Racing at the 2022 Snowshoe XCO World Cup was a dream come true–something I really hadn’t even dared to dream. I started mountain biking late–I was 28 the first time I raced a mountain bike, and nearly 30 the first time I ever did an interval (or trained for anything in the endurance-sports realm). In the last 5 years, I’ve often felt like I’m playing “catch up,” trying to race with women who have been racing mountain bikes 2- or 3-times as long as I have, with years of endurance training and skills practice.

Still pretty awed that I get to represent Team USA at the 2023 XCM World Championship in August!

I still remember driving home from a race at Brown County State Park in June of 2018 and talking with David Coar on the phone. It was the start of my first full season of racing mountain bikes, and I had just won my third consecutive race (in the Sport category). Being from the Midwest, the culmination of the season was always Iceman, the legendary Traverse City point-to-point mountain bike race that took place in early November, and as I talked to David that day on the phone, he suggested that I should try to race in the pro women’s field that November.

Up to that point, I was just having fun, dabbling in mountain bike racing like I had dabbled in cyclocross and crit racing. I never dreamt that it could be anything more. Volleyball was “my” sport, even though my knees and shoulder protested constantly.

But David’s comment got me thinking.

I’ve always been a “why not?” kind of person, and so I decided to give it a shot. (Ironically, my result that very first year racing in the pro field at Iceman is, to date, my best Iceman result yet). Thanks to some free coaching from a co-worker, I started to learn the art of training–intervals, endurance rides, rest days, and so much more–and it was addicting. I loved the structure and routine of training, as well as the purpose it gave me. I was hooked.

Still, world cups? National championships? Pan-Ams? World championships?

I didn’t even bother dreaming about them.

Then, in 2021, while flipping through the Blue Ridge Outdoors magazine, I happened to see that the 2024 World XCM Championships were going to be held at Snowshoe, in West Virginia. At that point, I had still never been to Snowshoe, but my imagination was captured. I knew there was no chance of really being competitive at a World Championship….but what would it take to qualify? Could I at least race there?

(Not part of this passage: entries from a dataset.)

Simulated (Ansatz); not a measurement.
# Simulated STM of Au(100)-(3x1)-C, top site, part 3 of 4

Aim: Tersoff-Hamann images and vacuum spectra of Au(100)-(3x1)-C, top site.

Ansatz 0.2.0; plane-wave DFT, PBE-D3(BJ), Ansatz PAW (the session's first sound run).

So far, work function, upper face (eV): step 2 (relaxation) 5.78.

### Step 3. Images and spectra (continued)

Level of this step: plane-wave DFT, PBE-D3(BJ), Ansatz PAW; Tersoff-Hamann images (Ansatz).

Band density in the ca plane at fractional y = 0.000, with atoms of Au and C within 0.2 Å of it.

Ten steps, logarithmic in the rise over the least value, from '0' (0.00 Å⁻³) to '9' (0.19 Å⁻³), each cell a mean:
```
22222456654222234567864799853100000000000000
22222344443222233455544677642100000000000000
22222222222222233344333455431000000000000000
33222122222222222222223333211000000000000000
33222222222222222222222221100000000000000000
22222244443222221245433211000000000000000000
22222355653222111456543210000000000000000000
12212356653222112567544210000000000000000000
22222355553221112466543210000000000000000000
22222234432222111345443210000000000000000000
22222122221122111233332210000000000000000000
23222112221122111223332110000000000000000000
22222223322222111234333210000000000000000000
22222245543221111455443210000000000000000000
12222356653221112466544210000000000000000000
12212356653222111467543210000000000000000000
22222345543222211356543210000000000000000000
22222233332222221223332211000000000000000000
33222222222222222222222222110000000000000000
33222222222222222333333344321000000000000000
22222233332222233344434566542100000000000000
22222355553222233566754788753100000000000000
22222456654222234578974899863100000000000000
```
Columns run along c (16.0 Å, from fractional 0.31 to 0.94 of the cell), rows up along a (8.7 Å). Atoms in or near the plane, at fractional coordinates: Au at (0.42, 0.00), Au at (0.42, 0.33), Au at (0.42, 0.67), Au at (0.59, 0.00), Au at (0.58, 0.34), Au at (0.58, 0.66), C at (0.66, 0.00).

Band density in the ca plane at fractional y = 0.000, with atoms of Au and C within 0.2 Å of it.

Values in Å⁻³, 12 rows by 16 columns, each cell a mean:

In a lot of ways, that moment shifted the trajectory of my racing. I had a new goal.

For the past two years, Snowshoe 2024 has been my focus.

Getting into the World Cup last year was a bit of a shock–and racing at that level (and in that terrain / conditions) for the first time was also a shock (welcome to Snowshoe, haha!). I didn’t have a great race that day, and my performance at the end of the season was even worse.

Completely destroyed at XCM Nationals in October 2022

I started 2023 with a new coach (Mike Schultz, of Highland Training) and improved confidence. Between the changes to the structure of my training and increased focus on descending confidently on more technical terrain, I came into the season feeling strong and hopeful.

Then I crashed.

Whiskey 50 was my first “A” race of the season and despite the heat and elevation, I was hoping for a good result. After missing a feed and splitting my knee open halfway through the race, I did finish, but not with the result I was hoping for. I knew that getting in the top 10 would be a stretch on a good day; 15th just didn’t feel like a result that “proved” I belonged with the top riders.

The e-mail from USA Cycling, notifying me that I’d been selected to race at the XCM Pan-American Championship came before I even had the stitches out. I couldn’t believe it. I had no results in the last 8 months that at all indicated I was capable of competing at the international level. The only reason I can come up with for my selection is that no other female riders wanted to go. Here again, I felt like my “why not try?” mentality had given me an opportunity that I otherwise wouldn’t have gotten.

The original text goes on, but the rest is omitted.